Re: parsing hostname -- implementation feedback

> The problem is in the production for 'qualified'.  To determine 
> whether an incoming ".abc" is a 'domainlabel' or a 'toplabel' requires 
> a significant lookahead, to the following '.' (if present) and the 
> character following that.  To determine if an incoming ".123" is valid 
> can require an arbitrarily long lookahead (e.g. 
> http://0.123.4.5.6.7.8.9.10.11.12.13.x/).
>
> I think parsing precisely according to the syntax would be greatly 
> simplified if the syntax were relaxed so that:
>
>   qualified = *( "." domainlabel ) [ "." ]
>
> i.e. drop the syntactic prohibition of URIs like this:
>
>   http://www.example.123./foo
>
> I appreciate this is not strictly correct, but I see no practical harm 
> from defining the syntax in this way and asserting the form of the 
> final domain label as an extra-syntactic constraint.  A (limited) few 
> tests with my browser  suggest that it does not syntactically prohibit 
> numeric top-level domain labels, but simply reports that the domain 
> cannot be found.

Doing that would cause the syntax to be ambiguous in regards to IPv4
addresses, which is why that syntax was added to the specification
in the first place.  The reason that literal IP addresses are explicitly
denoted is because applications are encouraged to convert them
directly to numeric IP rather than send everything to a DNS resolver.

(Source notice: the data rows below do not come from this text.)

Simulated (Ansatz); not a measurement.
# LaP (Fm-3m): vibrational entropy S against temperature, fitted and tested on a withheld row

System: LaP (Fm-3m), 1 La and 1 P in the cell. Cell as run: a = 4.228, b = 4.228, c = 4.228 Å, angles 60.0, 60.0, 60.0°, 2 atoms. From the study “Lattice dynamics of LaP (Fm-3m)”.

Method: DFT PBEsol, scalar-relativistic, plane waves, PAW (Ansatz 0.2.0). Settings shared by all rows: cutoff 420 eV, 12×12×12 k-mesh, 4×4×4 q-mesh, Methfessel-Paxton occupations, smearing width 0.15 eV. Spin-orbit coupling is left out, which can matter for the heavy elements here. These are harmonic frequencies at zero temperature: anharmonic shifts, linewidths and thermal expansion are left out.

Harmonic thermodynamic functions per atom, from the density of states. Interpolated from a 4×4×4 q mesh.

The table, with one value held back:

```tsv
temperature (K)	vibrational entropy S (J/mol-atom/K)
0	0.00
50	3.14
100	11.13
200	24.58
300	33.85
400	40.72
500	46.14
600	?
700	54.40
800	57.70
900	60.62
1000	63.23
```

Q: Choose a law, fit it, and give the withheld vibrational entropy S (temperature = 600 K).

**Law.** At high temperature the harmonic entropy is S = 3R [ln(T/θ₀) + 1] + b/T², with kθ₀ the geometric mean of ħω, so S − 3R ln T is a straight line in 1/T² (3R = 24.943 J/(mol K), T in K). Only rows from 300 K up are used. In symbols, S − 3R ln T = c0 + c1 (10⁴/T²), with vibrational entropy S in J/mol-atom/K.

> If you really want to keep the syntactic constraint in place, I 
> suggest an alternative approach:
>
> hostname  = qualified
> qualified = numericlabel "." qualified /
>             toplabel [ "." [qualified] ]
>
> numericlabel = DIGIT [ 0*61( alphanum / "-" ) alphanum

Well, that is harder for people to understand, but I agree that it is
better for LALR parsers.

> ...
>
> I think there's a typo in the syntax production for 'toplabel':
>
> s/alpha/ALPHA/ ?

Yes, thanks for noting it.

....Roy

Received on Friday, 7 March 2003 19:10:11 UTC